Solidarity-People Before Profit Bill to go before Dáil

People Before Profit TD Richard Boyd Barrett: ‘We have to keep 80 per cent of all known fossil fuels in the ground if we are to have any chance of fighting climate change.’  File Photograph: Reuters

A move to ban the issuing of fossil fuel exploration licences in Ireland features in a proposed Bill to be put before the Dáil by Solidarity-People Before Profit.

The Bill’s backers hope the level of cross-party support achieved last year, which resulted in a ban on fracking in Ireland, will be secured for their proposed legislation.

The Petroleum and Other Minerals Development (Amendment) Climate Emergency Measures Bill 2018 is due to be debated during Private Members Time on Wednesday.

Labour and Green Party TDs have indicated they will support it, while there has been no formal response from Fine Gael. Fianna Fáil, in a tweet from Deputy Timmy Dooley, said it would support the Bill.
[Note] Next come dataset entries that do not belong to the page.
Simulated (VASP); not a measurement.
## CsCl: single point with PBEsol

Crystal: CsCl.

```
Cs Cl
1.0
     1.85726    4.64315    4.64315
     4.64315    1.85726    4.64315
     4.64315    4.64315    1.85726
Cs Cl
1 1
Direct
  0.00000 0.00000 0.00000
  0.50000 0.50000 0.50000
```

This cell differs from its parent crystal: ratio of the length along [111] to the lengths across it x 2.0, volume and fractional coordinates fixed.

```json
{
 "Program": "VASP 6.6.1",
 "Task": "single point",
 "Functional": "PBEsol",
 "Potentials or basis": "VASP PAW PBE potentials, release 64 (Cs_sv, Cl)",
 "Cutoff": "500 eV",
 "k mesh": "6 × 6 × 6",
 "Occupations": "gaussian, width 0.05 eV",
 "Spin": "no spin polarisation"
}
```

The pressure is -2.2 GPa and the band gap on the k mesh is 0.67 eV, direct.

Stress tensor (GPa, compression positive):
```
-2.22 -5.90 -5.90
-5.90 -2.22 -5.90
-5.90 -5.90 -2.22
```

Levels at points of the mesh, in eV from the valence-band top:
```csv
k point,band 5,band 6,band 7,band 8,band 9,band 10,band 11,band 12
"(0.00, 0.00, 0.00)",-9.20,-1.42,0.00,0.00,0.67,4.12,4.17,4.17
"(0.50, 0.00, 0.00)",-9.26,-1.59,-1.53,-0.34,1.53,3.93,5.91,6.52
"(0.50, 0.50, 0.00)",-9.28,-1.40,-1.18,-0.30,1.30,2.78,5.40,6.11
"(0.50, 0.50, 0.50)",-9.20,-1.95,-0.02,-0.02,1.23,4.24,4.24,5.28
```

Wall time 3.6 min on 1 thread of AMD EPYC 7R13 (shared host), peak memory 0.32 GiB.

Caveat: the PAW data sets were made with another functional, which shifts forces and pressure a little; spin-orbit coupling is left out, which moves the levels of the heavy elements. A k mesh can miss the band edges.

The Bill would categorise current atmospheric levels of CO2 as “an emergency” and on that basis call on the Government not to issue any new fossil fuel exploration licences – France, Costa Rica and Belize have already implemented similar measures.

At a press briefing, People Before Profit TD Richard Boyd Barrett, said: “We have to keep 80 per cent of all known fossil fuels in the ground if we are to have any chance of fighting climate change.”

Their “pretty simple and modest” Bill would mandate the Government to stop issuing new licences while carbon in the atmosphere registers over 350 parts per million and would declare “a climate emergency”, necessitating an appropriate response. “Currently, there is over 400ppm in the earth’s atmosphere,” he added.

Threat to people now

Mr Boyd Barrett said the Bill, drawn up by TD Brid Smith, was in line with the Government’s stated position on national adaptation to climate change, its national mitigation plan, its “transition objective” in reducing greenhouse gas emissions and “support in principle, if not practice for the Paris Climate accord”.

While its response on climate to date was “more rhetorical than practical”, with special pleading in Europe on agriculture, supporting the bill would resonate hugely in an international context, he said.

Solidarity TD Paul Murphy, said: “Climate change is not something for future generations to worry about. It is a threat to people now.

“If fossil fuels continue to be burnt at the current rate, we will break through the 2 degree level which was agreed at Paris. There will be an average global temperature increase of around 5 degrees.”

There was a need for massive public investment in green, renewable energies and in public transport to seriously reduce emissions and the reliance on fossil fuels, he said.

“The Irish Academy of Engineers estimates that to do this effectively would cost about €35 billion over the next 12 years. This requires major, radical action now rather than the lip service which has been paid to it so far.’’

The Bill is being supported by the Not Here, Not Anywhere campaign group; Friends of the Earth Ireland and a number of other environmental groups including An Taisce and Trócaire development agency .

Acknowledging the current ecological crisis as a climate emergency was overdue, said Ciara Barry of Not Here, Not Anywhere. “This is not something we can just sweep under the carpet, not something we can renegotiate with the EU. This is the biggest threat of our time and our political system needs to start treating it as such.”

FoE Ireland director Oisín Coghlan added: “Supporting this Bill is not a vote to flick the light switch off but to shine a light on the path to a fossil-free generation. When the Dáil banned fracking TDs promised to return to the issue of offshore drilling. Supporting this bill is a way to fulfil that promise.”